The English mustard wasn’t love at first. When I first tried it, I found it too hot and salty. I asked myself the question several times: is there anything good in the English mustard at all? But as time went by, I got used to it and I started to like it. As I worked in a factory at the beginning of my carrier producing ketchup, mustard and mayonnaise, the subject is close to my heart and started to do some research about the English mustard.

How it is like?

The first thing to say about the English mustard is that it is very strong (hot), a Hungarian person like me would probably compare it to a very strong horseradish. The second thing you notice is the distinctive yellow colour and the salty taste. The English mustard contains only one spice, turmeric which gives the yellow colour to the mustard. And how strong is it? Very! Apparently, the English mustard is one of the strongest mustards in the world, perhaps there is a Japanese one that is stronger. All in all the taste is totally different of a Hungarian mustard which contains 10-12 types of spices or even the Dijon mustard seems to have mover flavour.

What to eat it with?

The English use mustard not only for hot dogs but for (cooked) beef (like we do at home with horseradish), steaks, but I have seen people having mustard with chips. As I watched people eating English mustard, I realized, they put only a small amount of it on a bite. I have to learn how to eat English mustard, less than we use at home. For cooking the English prefer using Dijon mustard, according to my observations.
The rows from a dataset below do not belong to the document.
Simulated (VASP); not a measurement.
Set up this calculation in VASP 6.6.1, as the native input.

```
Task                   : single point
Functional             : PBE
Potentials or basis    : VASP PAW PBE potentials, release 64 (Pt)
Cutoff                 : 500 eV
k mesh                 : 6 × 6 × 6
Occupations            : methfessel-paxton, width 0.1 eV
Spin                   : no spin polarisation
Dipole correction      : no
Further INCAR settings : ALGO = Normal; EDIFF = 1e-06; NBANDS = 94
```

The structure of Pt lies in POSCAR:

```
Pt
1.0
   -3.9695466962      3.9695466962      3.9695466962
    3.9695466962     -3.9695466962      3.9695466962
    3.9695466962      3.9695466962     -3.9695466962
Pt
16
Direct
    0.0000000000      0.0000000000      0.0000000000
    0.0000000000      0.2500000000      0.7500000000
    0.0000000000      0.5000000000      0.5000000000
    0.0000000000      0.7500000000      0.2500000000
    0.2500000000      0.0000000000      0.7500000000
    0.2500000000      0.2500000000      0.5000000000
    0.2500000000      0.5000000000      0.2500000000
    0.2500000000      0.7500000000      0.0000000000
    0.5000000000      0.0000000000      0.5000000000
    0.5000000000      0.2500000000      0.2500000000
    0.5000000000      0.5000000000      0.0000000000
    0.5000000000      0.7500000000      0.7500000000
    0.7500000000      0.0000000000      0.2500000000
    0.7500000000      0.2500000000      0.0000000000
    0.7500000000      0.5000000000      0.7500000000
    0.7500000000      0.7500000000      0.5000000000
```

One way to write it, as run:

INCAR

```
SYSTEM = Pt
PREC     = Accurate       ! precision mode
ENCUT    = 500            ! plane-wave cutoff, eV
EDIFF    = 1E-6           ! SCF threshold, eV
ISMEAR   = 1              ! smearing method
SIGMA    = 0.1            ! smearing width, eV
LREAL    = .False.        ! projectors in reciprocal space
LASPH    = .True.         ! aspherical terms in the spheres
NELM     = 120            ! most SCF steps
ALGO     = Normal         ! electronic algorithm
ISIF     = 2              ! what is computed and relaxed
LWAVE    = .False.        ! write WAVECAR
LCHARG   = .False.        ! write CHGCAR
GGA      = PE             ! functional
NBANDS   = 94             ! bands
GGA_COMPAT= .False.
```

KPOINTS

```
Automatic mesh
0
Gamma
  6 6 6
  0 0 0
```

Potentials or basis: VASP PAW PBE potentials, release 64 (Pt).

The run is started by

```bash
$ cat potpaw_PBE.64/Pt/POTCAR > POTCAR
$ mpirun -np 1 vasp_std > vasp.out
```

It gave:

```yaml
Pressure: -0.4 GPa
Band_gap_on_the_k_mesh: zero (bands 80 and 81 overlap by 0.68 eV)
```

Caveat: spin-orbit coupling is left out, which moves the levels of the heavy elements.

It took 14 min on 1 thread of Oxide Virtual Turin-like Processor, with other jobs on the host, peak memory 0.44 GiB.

The history of the Colman’s mustard

Perhaps the most popular mustard is the Colman’s mustard in England which logo contains a head of a bull, implying mustard is good with beef. The company was established by Jeremiah Colman in Norwich, Norfolk in 1804 when he bought an old mill at auction and started to produce mustard. In 1823 he took his step nephew, J. J. Coleman in the business which was taken over by him after Jeremiah Colman’s death in 1851. J. J. Colman and his wife cared for their employees, they established a nursery for their children and provided housing. The logo appeared in 1855 for the first time and was patented in 1876. The brand received the Royal Warrant in 1866 and the royal court to this day uses Colman’s mustard. In 1903 Colman’s bought the rival mustard company, Keen, Robinson & Company.

colmans mustard
Advert of Colman’s mustard in a Canadian magazine, 1896


colmans mustard
Colman’s Mustard

Unfortunately, I do not have any royalty free images showing you Keen’s mustard’s first advert, all I can do is to share the slogan which is from Shakespeare’s The Taming of the Shrew:

“What say you to a piece of beef and mustard?”

Keen’s mustard wanted to emphasize that mustard has already existed in Shakespeare’s time and Keen’s was the first company 125 years after Shakespeare’s death producing mustard. This idea may appear a bit strange or odd, but in the 18th and 19th century quotes like this certainly had the desired impact. If I had to chose a quote today for a mustard advert, I would simply go for the one by Mable in “You rang, M’lord?”:

“If God didn’t want us to eat meat, he would not have created mustard.”


PS: Those who would like to try the English mustard, it is available at Tesco in Hungary.